Yesterday afternoon I got into a brief Twitter discussion with Sean and Jesse from Crawfish Boxes, Brian from Climbing Tal's Hill and Steve, from somewhere. I forget. Our subject: the Astros first overall pick in the 2012 June Amateur Draft.
Mark Appel's had a good two starts for Stanford, giving up one run over both, striking out 10 his last time out. But people are still not wowed by him. Whispers are he's a safe pick. And this is maddening. Because we have to get this right. If only we had some prospect eight ball where we could peer into the future. And while we could curse having the number one pick and any additional pressure that comes with it, the Astros are in an enviable position, even if there is not an obvious standout, such as Bryce Harper or Stephen Strasburg.
As much as you can knock Bobby Heck and the scouting department they have zeroed in on 'their guy' for the Astros first round pick very early in the last two years. You only had to see their war room blow up when the Padres announced the Cory Spangenberg pick last year to know that George Springer had been their goal all along. You may not be enamoured either with Delino DeShields Jr. but they made a beeline straight to him in 2010.

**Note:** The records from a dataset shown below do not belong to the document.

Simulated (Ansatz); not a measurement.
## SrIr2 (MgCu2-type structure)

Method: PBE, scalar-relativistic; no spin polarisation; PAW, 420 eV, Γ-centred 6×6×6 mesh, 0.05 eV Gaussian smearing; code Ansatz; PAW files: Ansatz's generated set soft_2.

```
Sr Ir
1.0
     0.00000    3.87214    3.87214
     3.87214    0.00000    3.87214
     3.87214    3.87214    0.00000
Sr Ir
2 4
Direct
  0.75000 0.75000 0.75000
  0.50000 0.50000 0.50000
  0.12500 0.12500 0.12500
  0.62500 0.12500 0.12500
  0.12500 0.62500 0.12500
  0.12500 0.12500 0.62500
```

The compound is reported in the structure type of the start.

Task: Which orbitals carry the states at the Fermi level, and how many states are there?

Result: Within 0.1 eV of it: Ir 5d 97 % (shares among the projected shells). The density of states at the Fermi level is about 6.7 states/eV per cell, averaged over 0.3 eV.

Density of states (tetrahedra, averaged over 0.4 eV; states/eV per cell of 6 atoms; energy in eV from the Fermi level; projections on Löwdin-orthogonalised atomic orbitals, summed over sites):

Anyone getting Derek Jeter syndrome yet? Because we cannot worry that even though we pick who we think is the best guy those below him might eclipse what he achieves during his career. And this is not a perfect allegory because we have no idea if there will be a talent like Jeter available for years to come.
The most salient point made by Brian is that short-termism got us where we are now. We have to create a pipeline not draft all our prospects so that they get to the majors as quickly as possible.
The backdrop to this is Keith Law's draft board for 2012 with Byron Buxton leading the charge, with Appel at three. Now Law is one man and we do not have to agreee with his opinions even if we listen to them. And a hell of a lot could change in the next three months.
I have in my mind a pitcher, because the last thing I want to see happen is for the Astros to draft another center fielder/shortstop/catcher with their first pick, and I think others would agree with me. I do not have the evaluating skills to predict with any certainty where the Astros should direct their pick, so I'll leave that up to David, who picked George Springer minutes before the selection last year. But should they be limiting themselves to pitchers or be drafting the player with the most potential? A doozy for sure.
The only filip in all of this is that the Astros have two other picks in the top 50 (ish), with a selection in the supplemental round then the first selection in the second round. But with the 2012 draft not so deep as last year's, the scouting office might not be able to hit home runs on each, adding the new slotting rules into the bargain.
Then there is the idea floating on Twitter that the Astros could sign Jorge Soler, the Cuban outfielder, so there is less pressure on them to take a bat with the first pick. I was surprised as anyone else to see the Astros linked to Soler in a piece by the Chronicle's Zachary Levine, and enjoyed this further piece from the Caller Times on the 19-year-old.
"I have seen him before," Luhnow said, adding that he's been in contact with Soler's camp. "He's still not at the point where he's a free agent yet, but we're keeping tabs on him."
This is not the strongest declaration of interest that I have ever seen, but Jim Crane has gone on record to say if Jeff Luhnow comes to him with a proposition to spend money that makes sense, he would consider it. However, considering it might take around $30m to lock him up, that seems exorbitant amount just so the Astros don't feel guilty about taking a pitcher #1. Incidentally before Carlos Lee and Brett Myers are shooed off the roster, the Astros are on the hook to pay them a combined $32.5m. If the Astros do sign Soler, it should be because they think he is worth the money.
If you look at 2013 and what Crane will be spending, paying Soler that amount of money seems less crazy than other free agent options he might be presented with over the next few years. For a team that figures not to be competitive for the next two years, Soler represents an intriguing punt into the long grass.
Meanwhile John Sickels ends the top 100 season (he actually has 120) by placing Jarred Cosart at 108, George Springer at 55 and Jonathan Singleton at 47. Booo...
And lastly, Nick Cafardo of the Boston Globe still cannot get over the shock that no team wanted Wandy Rodriguez. It is now a running joke that Cafardo includes Rodriguez in some way to his weekly notes. This time he states that teams will try to acquire Rodriguez in July and that the Astros are willing to absorb around half of his contract, which by that time would amount to about $15m of the $30m left.